Hey Simon,
Sure, I can try your proofs. I will try to prove the stronger statement.
A lot of this is just reproving the adjoint functor theorem for posets, but I am trying to internalize this stuff so I am reviewing it.
> Suppose \\(\mathcal{V}\\) is a monoidal partial order which has all joins, then \\(\mathcal{V}\\) is closed if and only if the monoidal product distributes over joins.
**Proof.**
Let \\(\mathcal{V} = (V, \leq, \otimes, I, \bigvee)\\) be a monoidal partial order with arbitrary joins \\(\bigvee\\).

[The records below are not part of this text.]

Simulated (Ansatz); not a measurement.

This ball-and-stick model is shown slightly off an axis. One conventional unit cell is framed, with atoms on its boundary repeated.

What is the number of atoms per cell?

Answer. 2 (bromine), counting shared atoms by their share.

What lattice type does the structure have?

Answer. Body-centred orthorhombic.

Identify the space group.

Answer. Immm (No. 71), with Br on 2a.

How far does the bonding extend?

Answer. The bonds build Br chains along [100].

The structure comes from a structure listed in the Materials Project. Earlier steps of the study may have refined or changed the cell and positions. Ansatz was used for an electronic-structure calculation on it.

**Closed** \\(\implies\\) **Distributivity**: Assume \\(\mathcal{V}\\) is closed. Then \\(\mathcal{V}\\) has a [residual](https://en.wikipedia.org/wiki/Residuated_lattice) \\(\multimap : V \to V \to V\\) such that \\(a \otimes - \dashv a \multimap -\\). Using this Galois connection we have
\[
\begin{align}
\bigvee (a \otimes x) \leq y
& \iff \forall x. a \otimes x \leq y \\\\
& \iff \forall x. x \leq a \multimap y \\\\
& \iff \bigvee x \leq a \multimap y \\\\
& \iff a \otimes \bigvee x \leq y
\end{align}
\]
Hence \\(\bigvee (a \otimes x) \leq y \iff a \otimes \bigvee x \leq y\\).
Since \\(\bigvee (a \otimes x) \leq \bigvee (a \otimes x) \\) we have \\(a \otimes \bigvee x \leq \bigvee (a \otimes x). \\)
Moreover, because \\(a \otimes \bigvee x \leq a \otimes \bigvee x \\) we have \\(\bigvee (a \otimes x) \leq a \otimes \bigvee x. \\)
Hence \\(\bigvee (a \otimes x) = a \otimes \bigvee x \\) since \\(\mathcal{V}\\) is a partial order.
**Distributivity** \\(\implies\\) **Closed**: Assume that \\(\mathcal{V}\\) distributes \\(\otimes\\) over \\(\bigvee\\). To show that \\(\mathcal{V}\\) is closed, we need a right adjoint to \\(a \otimes -\\). Using the old result from [Lecture 6](https://forum.azimuthproject.org/discussion/1901/lecture-6-chapter-1-computing-adjoints/), if the right adjoint \\(a \multimap -\\) does exist it is defined by:
\[ a \multimap y := \bigvee\lbrace x\mid a\otimes x \leq y\rbrace \]
In order to establish \\(a \otimes - \dashv a \multimap -\\), we need to show:
\[
a \otimes x \leq y \iff x \leq a \multimap y
\]
The forward direction is simple and does not rely on distributivity. Assume \\(a \otimes x \leq y\\). Then we know that \\(x \in \lbrace x \mid a \otimes x \leq y \rbrace\\) hence \\( x \leq \bigvee \lbrace x \mid a \otimes x \leq y \rbrace \\), which is the same as \\(x \le a \multimap y\\).
The converse requires distributivity. Assume \\(x \leq \bigvee \lbrace x \mid a \otimes x \leq y \rbrace\\). Since \\(a \otimes -\\) is monotonic we have
\[
a \otimes x \leq a \otimes \bigvee \lbrace x \mid a \otimes x \leq y \rbrace
\]
So it suffices to show \\(a \otimes \bigvee \lbrace x \mid a \otimes x \leq y \rbrace \leq y\\).
Since \\(\mathcal{V}\\) is distributive by hypothesis, we have:
\[
a \otimes \bigvee \lbrace x \mid a \otimes x \leq y \rbrace = \bigvee \lbrace a \otimes x \mid a \otimes x \leq y \rbrace
\]
However we can see that \\(y\\) is an upper bound of \\(\lbrace a \otimes x \mid a \otimes x \leq y \rbrace\\), hence \\( \bigvee \lbrace a \otimes x \mid a \otimes x \leq y \rbrace \leq y\\), and thus the theorem by distributivity. \\( \qquad \blacksquare \\)
-----------------------------
I have been thinking about the assumption that \\(\mathcal{V}\\) has arbitrary joins.
Is there a closed monoidal partial order which does not have arbitrary joins?